Sep 092011
 

As a writer this to me is maybe the toughest question I’ve ever been asked and yet I volunteered to answer it. I’m participating in the Blog-A-Licious Blog Tour 9 with many other authors who are answering the same question. I’ll list the other participants below for your continued adventure into which they would rather be – a writer or a reader.

Readers without writers are interpreting pictures while writers without readers must ponder why they write. But don’t we anyway? I sure so. I know that writing is what I do best, know it’s something I need to do to survive and often use it as an escape and comic relief but I often wonder why I keep doing it. It’s for me, of course, and always for my readers but still… with so many other higher paying professions that catch my interest I wonder.

When I pick up a good book, one I can’t put down even though life calls the book travels with me in case I get to read even just one more sentence – and even if I’m reading it again, I feel free. It’s such an easy way to escape the normal humdrums of existence and breath a sigh of relief that a friend isn’t a murdered or being murdered, that everything is solved in just 400 or so pages; just a few hours.
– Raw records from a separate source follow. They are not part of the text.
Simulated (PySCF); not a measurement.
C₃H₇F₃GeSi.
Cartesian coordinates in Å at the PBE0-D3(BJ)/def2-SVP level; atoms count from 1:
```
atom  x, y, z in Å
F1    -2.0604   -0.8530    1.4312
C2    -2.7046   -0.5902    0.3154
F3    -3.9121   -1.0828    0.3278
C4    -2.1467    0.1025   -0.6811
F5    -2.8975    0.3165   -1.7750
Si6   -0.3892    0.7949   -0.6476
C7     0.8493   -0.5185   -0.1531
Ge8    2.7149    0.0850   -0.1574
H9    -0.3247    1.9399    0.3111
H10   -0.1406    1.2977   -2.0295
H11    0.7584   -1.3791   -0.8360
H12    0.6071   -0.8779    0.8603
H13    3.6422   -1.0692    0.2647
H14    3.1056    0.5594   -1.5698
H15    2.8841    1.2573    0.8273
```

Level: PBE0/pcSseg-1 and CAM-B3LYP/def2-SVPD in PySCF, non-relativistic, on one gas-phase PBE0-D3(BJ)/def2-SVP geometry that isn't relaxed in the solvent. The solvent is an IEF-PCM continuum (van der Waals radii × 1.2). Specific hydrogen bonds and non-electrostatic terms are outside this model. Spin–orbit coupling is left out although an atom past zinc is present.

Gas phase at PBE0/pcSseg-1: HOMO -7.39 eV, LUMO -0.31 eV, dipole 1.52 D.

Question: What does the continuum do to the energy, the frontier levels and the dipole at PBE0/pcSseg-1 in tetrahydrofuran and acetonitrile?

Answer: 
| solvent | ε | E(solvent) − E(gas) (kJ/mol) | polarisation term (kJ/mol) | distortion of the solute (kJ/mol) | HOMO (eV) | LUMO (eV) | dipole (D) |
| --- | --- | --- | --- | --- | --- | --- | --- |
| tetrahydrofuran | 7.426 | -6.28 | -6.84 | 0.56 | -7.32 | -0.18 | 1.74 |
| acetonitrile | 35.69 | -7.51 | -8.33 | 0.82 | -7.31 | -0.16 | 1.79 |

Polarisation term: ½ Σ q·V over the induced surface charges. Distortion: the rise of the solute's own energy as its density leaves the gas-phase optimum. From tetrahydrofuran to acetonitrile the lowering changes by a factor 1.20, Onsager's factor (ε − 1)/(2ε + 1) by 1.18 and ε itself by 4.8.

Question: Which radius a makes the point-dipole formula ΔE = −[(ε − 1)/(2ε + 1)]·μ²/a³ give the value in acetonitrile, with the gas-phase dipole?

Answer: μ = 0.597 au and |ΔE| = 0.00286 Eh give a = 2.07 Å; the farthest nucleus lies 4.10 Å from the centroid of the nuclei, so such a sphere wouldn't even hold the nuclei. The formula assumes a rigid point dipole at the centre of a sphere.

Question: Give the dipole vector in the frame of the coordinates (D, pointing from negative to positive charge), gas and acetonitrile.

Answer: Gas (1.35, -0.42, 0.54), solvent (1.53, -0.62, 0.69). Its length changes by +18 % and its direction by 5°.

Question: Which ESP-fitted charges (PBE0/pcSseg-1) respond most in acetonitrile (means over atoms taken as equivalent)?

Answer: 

It’s the books that I struggle to get through, the ones I wonder why someone created a cover for or bothered printing from the computer that inspire me the most. The good books make me think “I can do this” while the terrible ones have me realize I bought the book (or someone did) and so someone will buy mine.

I don’t know what the others will say to this – that’s what makes a blog tour so much fun – but I really but believe I’d rather be a reader until my soul and heart scream out to put it down and bleed.

Thank you for this opportunity and thank you for reading,

Sarah Butland

And thank these bloggers for writing (this post is due to be posted before tomorrow):

1. Karen – http://www.karenvwasylowski.blogspot.com
2. Roy – http://royd-spiltmilk.blogspot.com/
3. Janu – http://janukulkarni.blogspot.com
4. Karen – http://www.britsunited.blogspot.com
5. Dora – http://peacefrompieces.blogspot.com/
6. Nat – http://readingromances.wordpress.com/
7. Deborah – http://deborahbatterman.com/
8. Sarah – http://sarahbutland.com/blog/
9. Sulekha – http://sulekkha.blogspot.com/
10. Dora – http://blogaliciousauthors.blogspot.com/

  4 Responses to “A Reader or Writer … Which Would You Rather Be?”

  1. Well, Sarah, it is a bit of both. I have always read and I have always written. Oh none of my work has been published – YET. But you know what? It really does not matter (truthfully) to me whether my work is published or not. That is not the force that drives me to write. I write because I need to. I wrote when I was just a little girl – winning my first ‘award’ in grade 5 – they had a school district contest through CNIB – I think the subject was ‘what does your eyes mean to you’ or something like that. I actually won. I remember going to the CNIB office and getting a cheque (I truly do nto remember the amount) and getting a picture taken for the local paper. I remember writing in High School and having my guidance counsellor tell me I should become a writer – that the English Teacher would praise my work. I remember the teacher taking me aside and telling me I had a gift. I remember writing a parody of Paradise Lost.
    But reading – read I did – from Jonathan Livingstone Seagull (I think my still favorite book ever) to other books that I have kept in my bookcase. There is also a shelf of books that I have picked up and never quite got around to finishing – if a book has not caught my attention and interest after the first 5 chapters (depending on the length of the chapters), then I simply close it and put it on that bookshelf. They usually end up going to the University Women’s Annual Book Sale in May.
    What I read must be worth my time. And many books have transported me to places I have loved and many places I have hated but have been transfixed and transformed by both.
    Writing is my ability to breathe. From the ‘Dear Diary’ entries, to writing letters by snail mail to lovers (before I was married), to letters to my husband, to letters to my son, to journalling when I was lost and confused, to now writing for the pure joy of it; I need to write. I cannot imagine not being able to write. It transforms me as much a good book does. It also transports me to another place just as a book can.
    Which do I prefer – reading or Writing? The typical answer of ‘both’.

  2. Nice to know your view. I know the feeling when reading a interesting book, you don’t feel like putting even if your house is burning down.

  3. Hi Sarah! I think all the time about how freeing it must be to just be a reader – to get all the pleasure of losing yourself in someone else’s work without constantly agonizing over your own – but I don’t think my mind and soul would ever allow me to “clock out” and quit writing. 🙂

  4. To be a good writer, one must be a good reader first – yes? As a writer and writing instructor, I tell my students to read good lit – and a little bad as well to build the confidence and realize, hey, I can beat THAT any old day!